The duck reference was poorly handled. I know it demonstrstes that the Target is wealthy and mysterious, but it seems out of place the way it was done. Perhaps describing Nom's mission and the surroundings slightly would make the information more poignant. Just "Oh look, he's eating duck." is too obvious and deliberate. I'm also not believing that Joe-Cantina has duck laying around fresh for no reason. In other words, make the duck thing work with the story. It has to go in because it would have anyway, not because it has to be. Dong ma?

There were multiple capitalization errors, which shouldn't be hard to find and fix. Sentences like, Suddenly, Nom heard the ignition of a lightsaber from behind him. Should be written in the active voice, not passive. Suddenly, Nom heard a lightsaber ignite behind him. Try to cut down on 'Target" and 'Command' by using pronouns, the repetition is annoying.

Another problem with this not being a complete tale is that nothing important really happens. There is no plot or climax or growth or anything. It definitely seems to have been written in a hurry.
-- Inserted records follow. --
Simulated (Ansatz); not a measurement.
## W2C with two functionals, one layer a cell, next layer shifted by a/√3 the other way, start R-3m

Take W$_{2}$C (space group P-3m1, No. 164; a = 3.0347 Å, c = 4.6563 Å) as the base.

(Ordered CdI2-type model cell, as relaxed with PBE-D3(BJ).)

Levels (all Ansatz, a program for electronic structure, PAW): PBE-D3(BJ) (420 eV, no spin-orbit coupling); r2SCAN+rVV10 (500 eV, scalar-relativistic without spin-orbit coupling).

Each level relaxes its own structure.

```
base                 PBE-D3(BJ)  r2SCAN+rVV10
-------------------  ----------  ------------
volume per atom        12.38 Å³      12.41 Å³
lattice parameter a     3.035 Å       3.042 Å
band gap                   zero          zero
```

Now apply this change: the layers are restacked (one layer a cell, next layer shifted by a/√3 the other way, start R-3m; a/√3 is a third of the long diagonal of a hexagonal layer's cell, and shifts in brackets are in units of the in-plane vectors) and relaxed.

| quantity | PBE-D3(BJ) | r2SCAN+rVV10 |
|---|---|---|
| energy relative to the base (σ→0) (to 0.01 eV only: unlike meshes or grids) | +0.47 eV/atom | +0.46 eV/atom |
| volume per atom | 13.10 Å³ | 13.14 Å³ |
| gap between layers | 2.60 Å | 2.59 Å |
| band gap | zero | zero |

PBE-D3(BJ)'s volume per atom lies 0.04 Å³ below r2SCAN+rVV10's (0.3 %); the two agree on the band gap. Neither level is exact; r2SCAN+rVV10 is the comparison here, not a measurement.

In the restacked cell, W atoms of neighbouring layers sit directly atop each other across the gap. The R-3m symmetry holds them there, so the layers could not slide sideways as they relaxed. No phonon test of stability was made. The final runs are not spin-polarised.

The main problem is Starkiller himself. He's too cool, and has all the traits of a Gary Stu in the making.(See, I know fanfic terms. Look at me! ;) He is named after you, for one, which is bad. He can kill seven Sith Knights with ease, he has an unheard of black lightsaber, he has a smoke belt, he's mysterious, cool, and flawless. In other words, he's boring. Make him real. He's too damn cool. Even if the story is told from Nom's perspective, this guy is the star and he ruins it. Give him one arm or something.

I'm hoping you can fix everything in the next installment, because alone, this one sucks.

'Course, I still loves ya, I just hate the story.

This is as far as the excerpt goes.